UNESCO announced today that it is launching a campaign to protect the cultural heritage of Haiti. Amid the carnage, this may seem like a low priority, but, as Director General Irina Bokova explained:
This heritage is an invaluable source of identity and pride for the people on the island and will be essential to the success of their national reconstruction.
In other words, this heritage, if maintained, could be a foundation upon which to rebuild. It’s obviously not enough on its own but could keep Haitians, and foreigners, driving toward the common purpose of reconstruction instead of fracturing toward self-interest. Perhaps more importantly, tourism is one of Haiti’s few sources of income and also possibly the source of its greatest potential income. The Dominican Republic had 4 million visitors in 2008.
UNESCO says it is building on its experience in Afghanistan and Iraq to help secure the cultural assets of Haiti. The importance of having a rich cultural history in the reconstruction of New Orleans also provides lessons. Sadly, it’s unlikely that the city would have received the infusion of aid and manpower it did if it weren’t the home of jazz and gumbo.

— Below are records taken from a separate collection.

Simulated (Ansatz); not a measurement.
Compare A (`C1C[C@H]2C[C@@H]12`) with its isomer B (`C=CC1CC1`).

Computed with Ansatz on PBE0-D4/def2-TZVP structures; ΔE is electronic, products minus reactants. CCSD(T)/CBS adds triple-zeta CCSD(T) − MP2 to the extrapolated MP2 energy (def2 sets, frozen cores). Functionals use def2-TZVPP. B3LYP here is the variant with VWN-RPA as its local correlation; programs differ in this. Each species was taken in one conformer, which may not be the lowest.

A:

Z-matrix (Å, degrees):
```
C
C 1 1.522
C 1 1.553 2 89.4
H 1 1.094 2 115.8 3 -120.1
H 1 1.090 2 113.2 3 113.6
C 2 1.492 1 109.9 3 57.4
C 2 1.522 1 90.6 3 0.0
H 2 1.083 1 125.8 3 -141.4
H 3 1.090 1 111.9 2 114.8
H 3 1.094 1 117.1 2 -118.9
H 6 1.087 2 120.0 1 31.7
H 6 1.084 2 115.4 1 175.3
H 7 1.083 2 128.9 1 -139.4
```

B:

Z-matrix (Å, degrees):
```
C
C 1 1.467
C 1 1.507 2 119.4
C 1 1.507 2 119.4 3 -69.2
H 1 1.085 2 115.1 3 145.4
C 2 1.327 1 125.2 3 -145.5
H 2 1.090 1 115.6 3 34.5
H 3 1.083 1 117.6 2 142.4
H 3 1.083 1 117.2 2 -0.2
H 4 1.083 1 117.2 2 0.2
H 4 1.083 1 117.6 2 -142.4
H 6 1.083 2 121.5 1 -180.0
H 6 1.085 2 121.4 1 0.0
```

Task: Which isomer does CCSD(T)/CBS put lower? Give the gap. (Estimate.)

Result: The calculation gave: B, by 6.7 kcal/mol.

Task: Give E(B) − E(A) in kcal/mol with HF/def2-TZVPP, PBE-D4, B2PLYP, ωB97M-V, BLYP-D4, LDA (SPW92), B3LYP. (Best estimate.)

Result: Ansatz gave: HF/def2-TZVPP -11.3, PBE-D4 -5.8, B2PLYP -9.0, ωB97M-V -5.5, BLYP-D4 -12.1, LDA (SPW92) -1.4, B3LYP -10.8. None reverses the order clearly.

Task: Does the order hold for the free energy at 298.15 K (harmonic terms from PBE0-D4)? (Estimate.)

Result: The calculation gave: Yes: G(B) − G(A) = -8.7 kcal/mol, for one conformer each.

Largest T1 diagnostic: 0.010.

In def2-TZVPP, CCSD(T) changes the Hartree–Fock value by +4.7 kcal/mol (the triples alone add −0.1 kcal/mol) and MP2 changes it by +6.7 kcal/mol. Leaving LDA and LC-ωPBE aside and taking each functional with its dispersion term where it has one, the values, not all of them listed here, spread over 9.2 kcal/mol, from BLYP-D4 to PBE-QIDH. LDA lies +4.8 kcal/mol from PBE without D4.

UNESCO specifically aims to keep “treasure hunters” from digging through the rubble of the Presidential Palace, built in 1918 and modeled after the White House, and the Cathedral of Our Lady of the Assumption, as well as edifices in the 17th-century French-colonial town of Jacmel, which Haiti had planned, prior to the earthquake, to put up for World Heritage status. France has already offered to rebuild the Presidential Palace.
As part of its campaign, UNESCO also called on UN Secretary General Ban to consider asking the Security Council for a temporary ban on “the trade or transfer of Haitian cultural property.”